The gigantic asteroid that killed off the dinosaurs slammed into Earth at the "deadliest possible angle," new research claims.
New simulations performed by British scientists show that the asteroid, believed to have been larger than Mount Everest, hit Earth at an angle of about 60 degrees, which maximized the amount of climate-changing gases that were thrust into the upper atmosphere.
The collision likely unleashed billions of tons of sulphur, blocking out the sun and triggering the nuclear winter that killed the dinosaurs and 75 percent of all life on our planet 66 million years ago, scientists say.
"For the dinosaurs, the worst-case scenario is exactly what happened. The asteroid strike unleashed an incredible amount of climate-changing gases into the atmosphere, triggering a chain of events that led to the extinction of the dinosaurs. This was likely worsened by the fact that it struck at one of the deadliest possible angles," lead researcher Gareth Collins, of Imperial College London's Department of Earth Science and Engineering, said in a statement.

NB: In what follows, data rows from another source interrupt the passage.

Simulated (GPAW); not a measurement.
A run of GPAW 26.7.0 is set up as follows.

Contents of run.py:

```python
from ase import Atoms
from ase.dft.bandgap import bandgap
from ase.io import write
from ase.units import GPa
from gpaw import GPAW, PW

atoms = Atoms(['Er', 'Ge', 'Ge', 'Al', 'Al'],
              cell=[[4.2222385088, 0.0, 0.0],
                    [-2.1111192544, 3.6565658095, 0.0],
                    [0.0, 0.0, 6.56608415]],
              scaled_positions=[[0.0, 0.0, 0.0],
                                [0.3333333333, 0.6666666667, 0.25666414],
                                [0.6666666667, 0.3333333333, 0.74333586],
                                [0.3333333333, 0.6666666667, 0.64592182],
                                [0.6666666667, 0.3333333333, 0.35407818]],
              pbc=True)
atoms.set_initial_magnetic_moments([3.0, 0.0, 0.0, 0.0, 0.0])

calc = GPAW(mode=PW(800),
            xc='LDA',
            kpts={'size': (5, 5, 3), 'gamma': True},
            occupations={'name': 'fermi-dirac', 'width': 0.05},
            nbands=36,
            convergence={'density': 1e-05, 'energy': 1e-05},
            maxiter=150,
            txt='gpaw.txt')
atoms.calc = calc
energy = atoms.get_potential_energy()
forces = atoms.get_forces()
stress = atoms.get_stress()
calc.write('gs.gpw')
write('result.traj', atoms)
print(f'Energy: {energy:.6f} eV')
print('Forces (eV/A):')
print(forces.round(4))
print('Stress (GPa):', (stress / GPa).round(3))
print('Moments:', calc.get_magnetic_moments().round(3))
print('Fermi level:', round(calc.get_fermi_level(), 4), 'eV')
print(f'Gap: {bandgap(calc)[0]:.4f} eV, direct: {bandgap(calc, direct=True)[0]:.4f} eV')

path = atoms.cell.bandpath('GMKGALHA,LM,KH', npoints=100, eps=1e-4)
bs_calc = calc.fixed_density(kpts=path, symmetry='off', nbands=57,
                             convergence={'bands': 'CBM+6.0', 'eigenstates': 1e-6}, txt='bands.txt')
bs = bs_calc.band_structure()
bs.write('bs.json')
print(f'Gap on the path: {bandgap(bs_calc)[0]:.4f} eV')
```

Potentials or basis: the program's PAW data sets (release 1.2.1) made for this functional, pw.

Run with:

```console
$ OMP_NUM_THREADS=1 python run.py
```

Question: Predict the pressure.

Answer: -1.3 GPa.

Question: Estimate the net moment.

Previous studies have reportedly suggested the huge rock slammed into Mexico's Yucatan Peninsula at 30 degrees, while other studies have claimed it crashed almost straight down at 90 degrees.
Researchers believe if the asteroid's approach been shallower or steeper its devastation would have been less widespread.
"Our simulations provide compelling evidence that the asteroid struck at a steep angle, perhaps 60 degrees above the horizon, and approached its target from the northeast," Collins said. "We know that this was among the worst-case scenarios for the lethality on impact, because it put more hazardous debris into the upper atmosphere and scattered it everywhere -- the very thing that led to a nuclear winter."
The blast left a massive 120-mile-wide crater, vaporizing everything in its path and sending pushing plumes of sulphur and carbon dioxide into the prehistoric skies.
Everything within hundreds of miles was incinerated in minutes, according to scientists.
The results of the study were published Tuesday in Nature Communications.